Okay, so the NVIDIA RTX 3060 12GB is back on retail shelves, like, right now, as of July 5, 2026. This is a five-year-old card, right, it launched in 2021. And it’s showing up at prices around $329 in the US and €333 in Europe. That’s basically its original launch price. The big problem is the DRAM crisis, it’s a huge deal.
Global DRAM and GDDR supply is getting eaten up by AI infrastructure, like, at an insane pace. Memory manufacturers just can’t keep up with new fab capacity. Micron, SK Hynix, Samsung, they’re all locking in record-high memory prices with major customers for years. This isn’t a short-term thing.

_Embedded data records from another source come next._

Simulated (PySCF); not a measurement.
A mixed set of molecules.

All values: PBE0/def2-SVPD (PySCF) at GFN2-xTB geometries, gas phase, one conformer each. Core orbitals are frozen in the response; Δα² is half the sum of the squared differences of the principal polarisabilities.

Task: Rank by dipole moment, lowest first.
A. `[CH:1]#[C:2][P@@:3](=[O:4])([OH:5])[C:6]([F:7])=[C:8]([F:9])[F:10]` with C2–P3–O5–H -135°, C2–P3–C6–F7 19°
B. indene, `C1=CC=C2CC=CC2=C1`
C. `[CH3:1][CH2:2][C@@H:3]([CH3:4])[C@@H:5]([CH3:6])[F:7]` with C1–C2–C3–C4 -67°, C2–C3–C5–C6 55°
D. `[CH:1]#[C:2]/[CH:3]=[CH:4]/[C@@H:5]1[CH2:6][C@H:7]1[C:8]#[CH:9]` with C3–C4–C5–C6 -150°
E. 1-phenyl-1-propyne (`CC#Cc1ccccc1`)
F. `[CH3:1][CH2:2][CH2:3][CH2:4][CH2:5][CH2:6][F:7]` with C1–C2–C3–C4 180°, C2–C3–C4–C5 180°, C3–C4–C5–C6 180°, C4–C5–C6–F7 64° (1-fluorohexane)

Analysts don’t see any real relief until late 2027 or even 2028. So, what’s happening is that AI data centers need massive amounts of memory, and they can pay way more per gigabyte than a graphics card maker can. This means the memory goes to the AI guys, and GPU makers get whatever is left over. Video memory now accounts for a huge part of the cost to build a graphics card. On some cards, the memory itself costs more than the GPU chip did a year ago. NVIDIA actually cut its GeForce RTX 50 series production by like 30% to 40% in the first half of 2026.
They are redirecting memory supply to higher-margin products, you know, the AI stuff. This isn’t a rumor about scarcity, it’s a company choosing to build fewer gaming cards. The RTX 3060 12GB is an Ampere card, it’s older architecture. It lacks features like DLSS 4.5 and the newer Tensor cores that the Blackwell-powered RTX 50 series has. The newer RTX 5060 8GB, for example, is available for $349-$359, so it’s only a little more expensive than the old 3060.
The 5060 actually performs better in most games, unless you’re playing at 4K, which isn’t really the target for these cards. The 3060’s only real saving grace would be a price under $300, but it’s not there.AMD is also feeling the pinch. They told their board partners that GPU kit prices, which include the GPU die and GDDR6 memory, are going up by 10% in July. This is because GDDR memory is in short supply. The PC gaming market itself is still growing, though.
It’s projected to hit $96.69 billion in 2026, up from $86.12 billion in 2025. That’s an 8.52% CAGR through 2034. But the GPU side is just… it’s a mess. NVIDIA’s gaming revenue for Q2 fiscal 2026 was $4.3 billion, up 49% year-over-year, but that’s still a small piece of their overall revenue.
Their data center segment, that’s where the real money is, it was $41.1 billion in Q2 fiscal 2026, up 56% year-over-year. SK Hynix is planning an eight-fold increase in their 1c DRAM production for 2026. They are going from about 20,000 wafers per month to 160,000 to 190,000 wafers per month by the end of 2026. But even that huge increase won’t fix the current DRAM shortage, because the new production is already allocated, mostly for HBM for AI. Samsung was the only top-three memory maker to increase its DRAM market share in Q1 2026, going from 36.5% to 38.6%.
SK Hynix and Micron saw their shares drop. Total DRAM sales for Q1 2026 were $97.1 billion, up 85.8% from Q4 2025. I mean, the whole situation is just wild. It’s like, how long can this go on? I bought MU, Micron, back on January 15, 2024, at $88.50 a share.
I’m holding it until it hits $1500 or until the AI bubble bursts, whichever comes first. (I think it’s going to be the former, but who knows, right?) Micron’s 52-week high was $1,255.00, and their low was $103.38. It’s been a good ride so far. NVIDIA’s desktop GPU market share is still super dominant, like 90% in Q1 2026. AMD’s share actually decreased a tiny bit, and Intel gained a little. The RTX 50 Super refresh, which was supposed to fix VRAM capacity issues, slipped from a 2026 launch to a rumored CES 2027 debut.
NVIDIA’s Computex 2026 messaging was all about AI hardware, not new gaming silicon. Board partners are raising prices on existing RTX 50 cards by 10-15% because of rising GDDR6/GDDR7 costs. This is just the new normal, I guess.